A gas is a state of matter in which a substance does not have a specific shape or volume of its own, but adopts the form and size of its container. It was the early-seventeenth-century Flemish chemist-physician Jan Baptista van Helmont who coined the word "gas" (from the Greek chaos ) in order to convey the idea that a gas had an indefinite shape and size. This is an apt name because, as was later hypothesized and confirmed, gas molecules are distributed uniformly throughout a container without any apparent spatial organization, and they undergo incessant, seemingly chaotic, random motion.

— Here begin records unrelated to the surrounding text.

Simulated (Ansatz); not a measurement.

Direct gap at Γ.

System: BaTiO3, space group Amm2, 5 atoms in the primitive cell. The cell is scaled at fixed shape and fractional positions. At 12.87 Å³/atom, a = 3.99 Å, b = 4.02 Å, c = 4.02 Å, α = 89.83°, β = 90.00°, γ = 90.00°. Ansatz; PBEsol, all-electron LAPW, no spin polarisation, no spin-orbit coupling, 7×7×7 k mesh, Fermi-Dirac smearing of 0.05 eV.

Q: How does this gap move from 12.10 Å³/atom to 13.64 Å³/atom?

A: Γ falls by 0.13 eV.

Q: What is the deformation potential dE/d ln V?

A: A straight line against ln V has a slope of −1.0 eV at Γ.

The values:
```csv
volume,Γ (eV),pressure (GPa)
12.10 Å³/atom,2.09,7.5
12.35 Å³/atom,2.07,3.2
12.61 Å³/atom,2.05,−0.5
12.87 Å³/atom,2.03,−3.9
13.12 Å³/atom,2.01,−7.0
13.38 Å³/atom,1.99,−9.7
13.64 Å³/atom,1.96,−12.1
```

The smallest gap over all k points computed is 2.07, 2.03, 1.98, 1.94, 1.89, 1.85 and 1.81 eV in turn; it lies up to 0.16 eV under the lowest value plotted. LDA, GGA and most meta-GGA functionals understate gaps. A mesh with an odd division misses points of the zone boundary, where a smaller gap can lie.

A liquid, like a gas, has no shape of its own, but it does have a definite volume. Both states of matter are referred to as fluids because of their mobility, or tendency to flow. A gas is actually a low density fluid because the molecules are much farther apart than in a liquid where molecules are in close contact with each other. For example, at room temperature and at atmospheric pressure the density of air is about 0.0012 grams (0.000042 ounces) per cubic centimeter (g/cm 3 ), whereas the density of liquid air is approximately 0.810 g/cm 3 (at its normal boiling point of −209°C, or −344°F). This corresponds to an average separation between molecules in the gas phase that is about nine times larger than that for the liquid. A liquid is thus called a condensed phase—or a high density fluid—and is roughly 1,000 times more dense than a gas.
A compound exists in the gaseous state because the attractive forces between the molecules are weak and/or the average distance between them is large. Liquifaction, or condensation of the gas, may occur if the kinetic energy of the molecules is reduced (by cooling) and/or the intermolecular distance is made smaller (by compression).
There are four intrinsic, measurable properties of a gas (or, for that matter, any substance): its pressure P , temperature T , volume (in the case of a gas, the container volume) V , and mass m , or mole number n. The gas density d is a derived quantity, which is m/V. Before the relationships between these properties for a gas are discussed, the units in which they are usually reported will be outlined.
Pressure is defined as force per unit area. In the International System of Units (SI, or mks), unit pressure corresponds to one newton per square meter, which is denoted as one pascal or Pa (named after Blaise Pascal, the seventeenth-century French scientist). There are several other, more commonly used pressure units, however. One is the atmosphere or atm; it is based on the magnitude of the pressure actually exerted by Earth's atmosphere at sea level. Because atmospheric pressure varies, one atmosphere is simply defined as the pressure that is exerted by a 760-mm-high column of mercury, a dense liquid sometimes used to measure pressures. Note that 760 mm is equivalent to 29.91 inches, which is close to the value sometimes cited in weather reports of atmospheric pressure. Another pressure unit is the torr (named after the seventeenth-century Italian scientist Evangelista Torricelli). One torr is equivalent to one mm Hg.
One pascal corresponds to a very small pressure as compared with one atm, that is, 1 Pa = 9.86923 × 10 −6 atm. The bar is another commonly used pressure unit. One bar is defined as 10 5 Pa and is equal to 750 torr.
Temperature is often reported in degrees Celsius. One Celsius degree is defined as 1/100 of the temperature difference between boiling water and freezing water (both at 1 atm pressure). In this scale, the temperature of pure water at its freezing point is 0°C (32°F) at 1 atm pressure. Another important temperature scale is the absolute temperature. The absolute temperature of pure liquid water in coexistence with ice and water vapor (the triple point) is defined as exactly 273.16 kelvins (K). This condition corresponds to 0.01°C, and thus the relationship between the Celsius (t) and Kelvin scales (T) is
t = T − 273.15°
The significance of the Kelvin scale is that 0 K represents the lowest temperature that can, in theory, be attained and corresponds to the condition in which molecular translational and rotational motion ceases.
The SI unit of volume is the cubic meter (m 3 ), but in most scientific applications, volumes are usually measured in cubic centimeters (cm 3 ) or liters (L). One liter contains 1,000 milliliters (mL), or equivalently, 1,000 cm 3 .
The SI unit of quantity is called the mole (symbol n and abbreviation mol). It is derived from the Latin moles (meaning "a mass"). One mole of a substance contains Avogadro's number of elementary units of the substance. Because atoms and molecules are extremely small entities, Avogadro's number (N A ) is incomprehensibly large, 6.022 × 10 23 particles/mol. Thus, one mole of hydrogen atoms contains 6.022 × 10 23 H atoms, one mole of sucrose molecules consists of 6.022 × 10 23 sucrose molecules, and so forth.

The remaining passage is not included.